Group Name:A
Entitled Project:PIPE SERVER USING PIPES on stand-alone system
Mentor:Varun Sir
Captain:Pushpa
Team members:Satish,Dharmendra,Paras,Pushpa
Project progress details:
We have implemented the basic communication between single client & server through pipe today.
Great
We implemented the client server through pipe as well as fifo.
I would like to share my learning while creating client server pgm through PIPES.
We made a mistake by creating a single pipe and communicated between client1 & server & the client2 (which has the solution).We need to create two separate pipes and then establish the communication between client & server.
I am sharing my learning so that noone else should commit the same mistake.
Thanks
can anyone guide me the basic implementation difference between a counting semaphore & binary semaphore.
Binary Semaphores
A binary semaphore is a synchronization object that can have only two states:
*
Not taken.
*
Taken.
Two operations are defined:
*
Taking a binary semaphore brings it in the “taken” state, trying to take a semaphore that is already taken enters the invoking thread into a waiting queue.
*
Release . Releasing a binary semaphore brings it in the “not taken” state if there are not queued threads. If there are queued threads then a thread is removed from the queue and resumed, the binary semaphore remains in the “taken” state. Releasing a semaphore that is already in its “not taken” state has no effect.

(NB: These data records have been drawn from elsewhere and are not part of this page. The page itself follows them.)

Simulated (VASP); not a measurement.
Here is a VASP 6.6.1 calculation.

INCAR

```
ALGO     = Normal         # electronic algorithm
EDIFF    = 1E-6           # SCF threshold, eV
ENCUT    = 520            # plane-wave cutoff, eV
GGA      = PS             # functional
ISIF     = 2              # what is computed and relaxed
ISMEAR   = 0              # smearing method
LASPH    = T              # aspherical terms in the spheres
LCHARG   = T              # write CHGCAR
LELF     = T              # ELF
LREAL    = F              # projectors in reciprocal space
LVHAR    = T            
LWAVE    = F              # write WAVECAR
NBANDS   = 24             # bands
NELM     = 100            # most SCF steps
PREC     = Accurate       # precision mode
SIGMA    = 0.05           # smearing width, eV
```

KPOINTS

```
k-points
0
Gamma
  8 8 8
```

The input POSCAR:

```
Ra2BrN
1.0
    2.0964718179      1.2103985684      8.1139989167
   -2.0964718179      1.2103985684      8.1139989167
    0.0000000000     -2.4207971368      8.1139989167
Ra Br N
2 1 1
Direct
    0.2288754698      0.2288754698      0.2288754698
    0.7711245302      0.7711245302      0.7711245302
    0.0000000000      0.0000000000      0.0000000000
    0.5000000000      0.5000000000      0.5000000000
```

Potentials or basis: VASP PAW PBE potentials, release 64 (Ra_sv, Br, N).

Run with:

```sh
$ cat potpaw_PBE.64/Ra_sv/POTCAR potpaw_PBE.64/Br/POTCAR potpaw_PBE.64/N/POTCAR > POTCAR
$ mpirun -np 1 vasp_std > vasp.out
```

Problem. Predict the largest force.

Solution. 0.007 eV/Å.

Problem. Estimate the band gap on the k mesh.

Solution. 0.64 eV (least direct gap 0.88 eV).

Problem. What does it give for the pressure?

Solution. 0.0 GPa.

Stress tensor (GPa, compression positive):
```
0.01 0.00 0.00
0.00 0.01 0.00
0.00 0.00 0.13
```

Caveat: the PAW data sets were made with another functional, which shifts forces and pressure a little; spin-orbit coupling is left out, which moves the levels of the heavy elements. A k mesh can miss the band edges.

Binary semaphores have no ownership attribute and can be released by any thread or interrupt handler regardless of who performed the last take operation. Because of this binary semaphores are often used to synchronize threads with external events implemented as ISRs, for example waiting for a packet from a network or waiting that a button is pressed.
Because there is no ownership concept a binary semaphore object can be created to be either in the “taken” or “not taken” state initially.
Counting Semaphores
A counting semaphore is a synchronization object that can have an arbitrarily large number of states. The internal state is defined by a signed integer variable, the counter. The counter value (N) has a precise meaning:
*
Negative, there are exactly -N threads queued on the semaphore.
*
Zero, no waiting threads, a wait operation would put in queue the invoking thread.
*
Positive, no waiting threads, a wait operation would not put in queue the invoking thread.
Two operations are defined for counting semaphores:
*
Wait . This operation decreases the semaphore counter, if the result is negative then the invoking thread is queued.
*
Signal .This operation increases the semaphore counter, if the result is non-negative then a waiting thread is removed from the queue and resumed.
Counting Semaphores states diagram
Counting semaphores have no ownership attribute and can be signaled by any thread or interrupt handler regardless of who performed the last wait operation.
Because there is no ownership concept a counting semaphore object can be created with any initial counter value as long it is non-negative.
The counting semaphores are usually used as guards of resources available in a discrete quantity. For example the counter may represent the number of used slots into a circular queue, producer threads would “signal” the semaphores when inserting items in the queue, consumer threads would “wait” for an item to appear in queue, this would ensure that no consumer would be able to fetch an item from the queue if there are no items available.
A mutex is a synchronization object that can have only two states:
*
Not owned.
*
Owned.
Two operations are defined for mutexes:
*
Lock . This operation attempts to take ownership of a mutex, if the mutex is already owned by another thread then the invoking thread is queued.
*
Unlock . This operation relinquishes ownership of a mutex. If there are queued threads then a thread is removed from the queue and resumed, ownership is implicitly assigned to the thread.
Mutexes states diagram
Note that, unlike semaphores, mutexes do have owners. A mutex can be unlocked only by the thread that owns it, this precludes the use of mutexes from interrupt handles but enables the implementation of the Priority Inheritance protocol.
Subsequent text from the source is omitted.